Singapore weighs preserving Lee Kuan Yew's home as national monument


  • World
  • Thursday, 24 Oct 2024

FILE PHOTO: A view of an empty guard post outside former Prime Minister Lee Kuan Yew's Oxley Road residence in Singapore June 14, 2017. REUTERS/Edgar Su/File Photo

SINGAPORE (Reuters) - Singapore's heritage board will assess if founding Prime Minister Lee Kuan Yew's home should be preserved as a national monument, the culture ministry said on Thursday.

The late statesman's youngest child Lee Hsien Yang applied on Oct. 21 to demolish the single-storey bungalow on Oxley Road in central Singapore in line with his father's wishes.

Preservation as a national monument would mean the heritage board can stop any operation or activity that could destroy, damage or alter the home.

It has been in the centre of a public spat between the three Lee siblings since the statesman's death in 2015. The issue re-emerged recently after Lee's daughter who was living in the house died on Oct 9.

"We do not think that any option should be precluded, or closed off, at this stage," Minister for Culture and Community Edwin Tong wrote on Facebook.

In response, Lee Hsien Yang, who has become a political refugee in Britain as the feud snowballs, said: "Many expensive ministerial man hours were spent and expert input sought to study options and a detailed report was published in 2018. What need is there now to be studying this further?"

Lee Hsien Loong, the oldest of the Lee siblings who was prime minister from 2004 to May this year, thought it should be up to the government to decide.

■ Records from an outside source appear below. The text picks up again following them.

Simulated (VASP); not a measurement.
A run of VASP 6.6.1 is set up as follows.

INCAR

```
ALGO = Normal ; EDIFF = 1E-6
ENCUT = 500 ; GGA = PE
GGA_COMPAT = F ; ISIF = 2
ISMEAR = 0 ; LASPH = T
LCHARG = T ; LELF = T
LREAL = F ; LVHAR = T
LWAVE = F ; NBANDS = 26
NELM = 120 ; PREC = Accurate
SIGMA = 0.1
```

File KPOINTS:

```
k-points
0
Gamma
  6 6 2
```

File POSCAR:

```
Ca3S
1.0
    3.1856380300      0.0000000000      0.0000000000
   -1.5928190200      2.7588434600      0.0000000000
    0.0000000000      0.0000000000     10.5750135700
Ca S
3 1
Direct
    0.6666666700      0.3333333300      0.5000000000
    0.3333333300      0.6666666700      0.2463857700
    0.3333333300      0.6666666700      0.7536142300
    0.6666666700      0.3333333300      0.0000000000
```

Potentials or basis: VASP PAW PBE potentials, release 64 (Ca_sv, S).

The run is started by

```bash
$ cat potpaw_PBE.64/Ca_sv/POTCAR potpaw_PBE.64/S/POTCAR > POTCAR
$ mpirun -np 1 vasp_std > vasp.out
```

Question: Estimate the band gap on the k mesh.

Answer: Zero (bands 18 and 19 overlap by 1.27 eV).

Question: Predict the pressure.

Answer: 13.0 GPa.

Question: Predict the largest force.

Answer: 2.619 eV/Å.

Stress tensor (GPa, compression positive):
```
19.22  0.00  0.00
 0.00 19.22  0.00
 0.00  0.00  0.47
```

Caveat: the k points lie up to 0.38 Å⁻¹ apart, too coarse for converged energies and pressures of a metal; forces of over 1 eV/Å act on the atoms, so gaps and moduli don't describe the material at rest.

In 2018, a ministerial committee laid out three options for the house, including conservation and demolition, and said the decision would be left to a future government.

At that time, Lee Hsien Loong said he accepted the committee's conclusion and the range of options laid out.

Lee Kuan Yew told the Straits Times newspaper in 2011 that he wanted the house demolished because it would "become a shambles" if it were opened to the public, and he hoped its removal would improve land values in the neighbourhood.